Confession: I have neglected my duty as a library leader. With more than 10 years of experience working in three different types of libraries, and a multitude of specialized training under belt, I have neglected to strategically bring my library support staff into the conversation and up to speed on today’s public library services scene. I am still running the library clerk’s (circulation) position similarly to that of a grocer: smile, scan, and say goodbye. As a manager I must find ways to open the conversation and empower my staff to be a part of the ever-changing library community.
How much more empowering would it be if I was able to convey to my teams the scope of public library service today, the possibilities rather than the established procedures, the heart as well as the brain? Don’t we all secretly yearn to reach our community in deep and meaningful ways? This week I find myself wondering about how to make the Hyperlinked Library accessible to public library support staff.
Here are my first ideas:
Ask anyone! Our library is split into four areas: staff area, circulation desk, kid’s library, and main (adult collection-slash-public computers land). Everything we do, from the division of labor and decision-making, to how we treat our patrons is based on this model. I think we would promote and use our digital collection more if it existed within the four spaces of our library.

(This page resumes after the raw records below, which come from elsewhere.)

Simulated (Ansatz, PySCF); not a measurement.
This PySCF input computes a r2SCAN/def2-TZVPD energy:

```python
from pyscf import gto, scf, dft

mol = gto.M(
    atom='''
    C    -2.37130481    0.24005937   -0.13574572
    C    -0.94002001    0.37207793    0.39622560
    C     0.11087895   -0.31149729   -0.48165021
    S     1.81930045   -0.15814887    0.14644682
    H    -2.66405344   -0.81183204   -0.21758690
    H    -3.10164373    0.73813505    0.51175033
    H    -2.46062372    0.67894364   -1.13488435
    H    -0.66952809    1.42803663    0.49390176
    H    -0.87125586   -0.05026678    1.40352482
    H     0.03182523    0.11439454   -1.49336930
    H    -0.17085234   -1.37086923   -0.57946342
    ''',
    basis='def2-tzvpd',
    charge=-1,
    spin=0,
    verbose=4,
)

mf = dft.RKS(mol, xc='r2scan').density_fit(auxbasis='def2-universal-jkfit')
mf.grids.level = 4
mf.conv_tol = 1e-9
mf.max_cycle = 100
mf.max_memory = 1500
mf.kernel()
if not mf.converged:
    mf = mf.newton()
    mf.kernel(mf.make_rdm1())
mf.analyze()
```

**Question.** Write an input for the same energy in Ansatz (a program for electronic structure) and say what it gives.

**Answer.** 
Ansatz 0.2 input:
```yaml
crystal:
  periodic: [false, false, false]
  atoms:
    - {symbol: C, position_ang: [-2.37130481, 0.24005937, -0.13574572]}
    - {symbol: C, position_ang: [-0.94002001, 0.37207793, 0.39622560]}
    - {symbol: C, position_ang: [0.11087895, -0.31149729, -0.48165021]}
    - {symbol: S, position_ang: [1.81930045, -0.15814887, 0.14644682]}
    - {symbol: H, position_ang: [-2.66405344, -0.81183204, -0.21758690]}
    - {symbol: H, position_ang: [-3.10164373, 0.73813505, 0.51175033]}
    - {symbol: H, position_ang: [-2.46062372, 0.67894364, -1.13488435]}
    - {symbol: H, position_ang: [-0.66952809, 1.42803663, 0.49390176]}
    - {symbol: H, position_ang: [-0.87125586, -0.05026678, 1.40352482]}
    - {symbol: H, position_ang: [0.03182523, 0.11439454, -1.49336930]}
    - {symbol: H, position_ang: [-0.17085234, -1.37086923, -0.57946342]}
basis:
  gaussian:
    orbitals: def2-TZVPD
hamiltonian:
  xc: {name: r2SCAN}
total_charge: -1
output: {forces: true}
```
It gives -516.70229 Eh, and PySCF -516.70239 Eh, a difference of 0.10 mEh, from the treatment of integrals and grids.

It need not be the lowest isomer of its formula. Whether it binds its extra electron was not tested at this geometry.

Jakob Guillois Laerkes’ article on “The Four Spaces of the Public Library” makes an excellent counterpoint and opportunity for re-imagining our traditional library space in a contemporary way. Says Laerkes:
The model consists of four different overlapping ‘spaces’: the inspiration space, the learning space, the meeting space and the performative space. These four spaces’ overall objective is to support the following four goals for the public library in the future: Experience, Involvement, Empowerment, Innovation.
Boom! Cut right to it: we are missing the forest for the trees.
John N. Berry III shared the exciting happenings at Edmonton Public Library and how it transformed teamwork. He wrote:
Based on retail and library models, EPL has brought all customer engagement (information services, readers’ advisory, reference, digital literacy instruction, and customer service) under a single unified Discovery Service. The idea was that customers don’t group their queries into those categories and every customer engagement is a chance to showcase services and advocate for the system. Reference interview training for EPL staff is now called “discovery conversation sessions.
As I just mentioned above, our library has an extensive list of services—many of them digital—that are not reaching our users. We could be so much better at acting as information intermediaries if we spent more time discovering what our patrons want to learn, achieve or access.
Unlock the customer’s needs and release the awesome powers of our invisible collections. It’s a win-win situation.
Dokk1 library in Denmark is one of many inspirational transformation stories being discussed in library school today. This needs to be shared with today’s library teams. Check it out:
Here’s the message I think staff in small libraries need to hear: it’s okay to dream, and to dream big.
Everyone understands: our little library is never going to be an 8-story marvel the size of 10 city blocks. Still, why can’t we talk about how cool it would be if our little library, which is embedded in a community of off-grid and sustainability-conscious residents, became an earth-berm Hobbit hovel? While we are discussing Hobbit-landia Public Library, we may reimagine our underused wall space as a lush, low-cost vertical herb garden.
This post is all to say that the Hyperlinked Library, as “an open, participatory institution,” (Stephens, 2011, para. 2) is not complete until all staff members are welcome to the table, and that it is up to all who understand this to lead the way. It took me 1.5-hours to link 3 small library challenges to 3 future-thinking concepts discussed in freely available online articles that I was reading anyway. We can do this, and ‘not having time’ (my go-to reason why I haven’t done anything) is no longer an excuse.
- Laerkes, J.G. (2016). The four spaces of the public library.
- Berry III, J. (2014). 2014 Gale/LJ Library of the Year: Edmonton Public Library, Transformed by Teamwork.
- Stephens, M. (2011). The hyperlinked library.